How a group of artists stood up to the stale sensibilities in the name of free art
When the avant- garde art group Grønningen launched an exhibition at the Art Academy’s Charlottenburg venue overlooking Nyhavn in Copenhagen in January 1933, offending the public’s sensibilities was possibly the last thing this innovative band of artists had in mind.
They hired theatrical decorator Svend Johansen (1890-1970) to design and paint the exhibition poster.
Known for his provocative sense of humour, Johansen decided to shake up both the art world and the public by choosing a highly questionable motif for his poster: a voluptuous woman with a bare behind.

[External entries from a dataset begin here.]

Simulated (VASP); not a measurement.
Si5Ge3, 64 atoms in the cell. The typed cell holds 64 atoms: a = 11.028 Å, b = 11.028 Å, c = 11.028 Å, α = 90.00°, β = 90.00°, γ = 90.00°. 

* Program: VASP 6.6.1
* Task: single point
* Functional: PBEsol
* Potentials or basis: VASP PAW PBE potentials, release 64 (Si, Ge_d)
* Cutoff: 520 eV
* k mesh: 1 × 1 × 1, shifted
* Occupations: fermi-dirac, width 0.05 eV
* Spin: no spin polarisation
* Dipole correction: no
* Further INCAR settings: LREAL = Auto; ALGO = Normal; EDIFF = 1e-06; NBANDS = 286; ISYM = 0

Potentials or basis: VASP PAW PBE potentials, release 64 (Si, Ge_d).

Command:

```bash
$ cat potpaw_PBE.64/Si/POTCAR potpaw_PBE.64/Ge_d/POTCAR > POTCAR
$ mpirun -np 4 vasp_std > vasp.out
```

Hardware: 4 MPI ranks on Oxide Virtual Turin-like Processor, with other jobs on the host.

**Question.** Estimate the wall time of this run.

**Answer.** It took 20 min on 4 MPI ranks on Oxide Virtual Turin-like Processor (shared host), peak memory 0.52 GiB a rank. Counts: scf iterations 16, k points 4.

While such an image may seem rather innocent to us today, the year 1933 was part of an altogether more modest era. To say the poster raised a few eyebrows would be an understatement. The public was more or less used to new and innovative movements in the sometimes confusing world of art, but this was more movement than most could bear.
Public outraged
The poster was deemed “a horrifying sign of the times”, and the well-rounded maiden depicted therein characterised as “of obvious easy virtue”, and a “Jezebel … enticing us into the exhibition with unspoken promise of forbidden fruit in her provocative gaze” by disgusted citizens writing to the newspapers of the day.
Public outrage at the poster was perhaps best illustrated when members of the royal family paid an official visit to the exhibition. Responding to popular demand the police stepped in and ordered the poster’s most conspicuous element to be covered up.
Exhibition organisers were forced to capitulate. Artists Albert Naur and Hans Bendix masked out the offending posterior by pasting an advert for Jean Gaugin’s ceramics on top. Although the delicate sensibilities of many art lovers of the day were thus accommodated, the poster’s new ‘clean’ image became a source of much hilarity.
Johansen claimed to be perplexed by the reaction to the provocative buttocks. He argued that such a “motif”, as he called it, had been used in art for centuries.
A fresh coat
In fact from the 1890s onwards, the nation’s artists had become disgruntled with the direction in which art was moving. Many claimed the academy was out of tune with the mood of the times. As a result many young artists took to classes in so-called free art schools, rather than endure the staid, old-fashioned methods of the Royal Academy.
Subsequently, a group with the painter Johan Rohde at its helm banded together to form The Free Exhibition in 1892. Twenty-three years later, Grønningen was put together by a number of these ‘free’ artists rebelling against the original movement.
Grønningen’s aim was to push art to the limit. Grønningen artists, such as Harald Giersing, Olaf Rude, Edvard Weie, William Scharff and Jais Nielsen, began experimenting with Cubism during World War I.
The movement became more and more experimental, constantly pushing the boundaries of public perception and expectations. When the young Vilhelm Lundstrøm exhibited in 1918 with tree stumps mounted onto his canvases, critics moaned that now finally the concept of art had gone beyond all limits.
Fabulous Freddie
In the years that followed, other techniques were explored awakening such controversy and shock that exposed rear ends seemed like positive child’s play.
One of the nation’s first surrealists was the painter Wilhelm Freddie. In 1937 some of his works were shown at an exhibition in a gallery on what is now Copenhagen’s pedestrian street, Strøget.
In the public’s eye this was the last straw. Freddie’s dream-like scenes using sexual imagery “were nothing less than pornographic”. Just two days after the exhibition opened a band of police officers arrived and arrested Freddie and confiscated his beloved, yet controversial artworks.
The ‘offence’ cost Freddie, who was later to become a professor at the Academy of Art, his freedom for three days. The captured paintings were never returned but instead went on display at the Museum of Criminality for the next six years – in what became in its own right a popular exhibition – alongside an impressive array of murder weapons.